The overall consensus (on both this and the Y Board) seems to now be that SG has some sort of asset-related-‘bombshell’ that it will detonate (or threaten to detonate) come the June 6th confirmation hearing. Implicit in this consensus is that SG has, in some sort of undisclosed manner, communicated that fact to TPS, Black Horse, LTW and ANICO, and that each and every one of these disparate parties has adopted some sort of ‘collective-stand-down’ approach, vis-à-vis any further action with respect to their individually stated concerns.

Now, fresh off a stunning, if wholly uncontested victory in getting the DS approved (and my heart goes out to the abandoned Ms. Harper, and Messrs. Zollinger and Mason), Rosen moves the confirmation hearing back a month to June 6th. But why back it off so far into the future and heighten the risk that SG’s appeal will be heard? First it was March 18th, then May 2nd , and now June 6th. And why give SG additional time to conclude its investigation of the insider trading allegation, which could very well result in the preferreds being definitively ‘in-the-money’ as we roll into the confirmation hearing?

Let’s assume the ONLY thing that CAN be rationally assumed at this juncture: that the reason for setting the confirmation hearing date back a month was to give Rosen more than adequate time to extract every single bit of relevant asset related information contained in PJ Solomon’s noodle. And in doing so, let’s further assume that (as to Rosen) whatever PJ Solomon knows totally trumps any concern about insider trading or the likelihood that the appeal will come to fruition; and that’s because, in wanting to know what Solomon knows, Rosen protects HIMSELF AND HIS FIRM from a charge of bankruptcy fraud. In other words, PJ Solomon is Rosen’s ‘One Last River to Cross’, so to speak before the consummation of an otherwise ‘epic’, if not highly problematic crime. And strangely enough, SG’s recent actions (or the lack thereof) seem to nicely dovetail into Rosen’s now perceived concerns, in that SG has not, to date, opposed Rosen’s efforts in this regard; indeed, for all we know, discovery may already be underway, despite the readily available assertion of attorney-client privilege (which we’ve not seen), nor attorney work product defenses (which, again, we have not seen asserted) which could surely be relied upon to at least slow down, if not entirely bring to a screeching halt Rosen’s efforts in this regard).

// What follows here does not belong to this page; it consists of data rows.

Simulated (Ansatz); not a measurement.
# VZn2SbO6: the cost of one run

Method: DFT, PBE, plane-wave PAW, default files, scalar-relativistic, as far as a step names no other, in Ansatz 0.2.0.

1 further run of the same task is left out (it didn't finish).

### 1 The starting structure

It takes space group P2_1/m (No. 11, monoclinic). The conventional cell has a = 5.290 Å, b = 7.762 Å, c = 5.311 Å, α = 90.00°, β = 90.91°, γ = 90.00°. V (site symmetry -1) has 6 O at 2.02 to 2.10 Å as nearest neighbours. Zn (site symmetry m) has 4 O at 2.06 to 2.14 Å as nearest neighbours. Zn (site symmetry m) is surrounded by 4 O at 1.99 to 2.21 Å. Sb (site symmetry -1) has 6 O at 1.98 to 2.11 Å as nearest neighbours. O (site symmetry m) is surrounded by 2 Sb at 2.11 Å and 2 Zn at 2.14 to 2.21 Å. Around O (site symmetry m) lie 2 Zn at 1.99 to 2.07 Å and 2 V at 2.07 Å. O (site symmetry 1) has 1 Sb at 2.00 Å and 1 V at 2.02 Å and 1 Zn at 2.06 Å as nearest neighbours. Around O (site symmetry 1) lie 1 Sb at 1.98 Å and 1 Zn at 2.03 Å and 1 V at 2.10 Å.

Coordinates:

However, let’s forget about all that; and for the sake of this very brief analysis, let’s stack the deck completely in Rosen’s favor and see where it takes us … just for fun/. Let’s assume that Rosen does everything short of water-boarding Solomon to extract everything he knows about WAMU’s assets. And let’s also assume that SG files no objections to that discovery. I’d respectfully suggest that there’s ONLY one conclusion which could be reached to explain such behavior; such inaction on the part of an otherwise highly-motivated (and thoroughly INCORRUPTIBLE SG … and I certainly believe them to be exactly that). And that’s that Solomon doesn’t possess the ‘bombshell’ … but that it is possessed by SOMEONE ELSE; someone yet unidentified, and thus wholly beyond the prying reach of Rosen’s discovery. Someone who doesn’t merely know about a bombshell, but is, in fact, the bombshell itself.

Yesterday, Mordicai hit on it by saying: “In the meantime [SG] kept their valuation information secret so they could go about getting interested buyers or capital, so they could create a workable alternative por. The senior note holders have to be paid off someway or another , before the litigation against fdic and jpm could ever continue imho” …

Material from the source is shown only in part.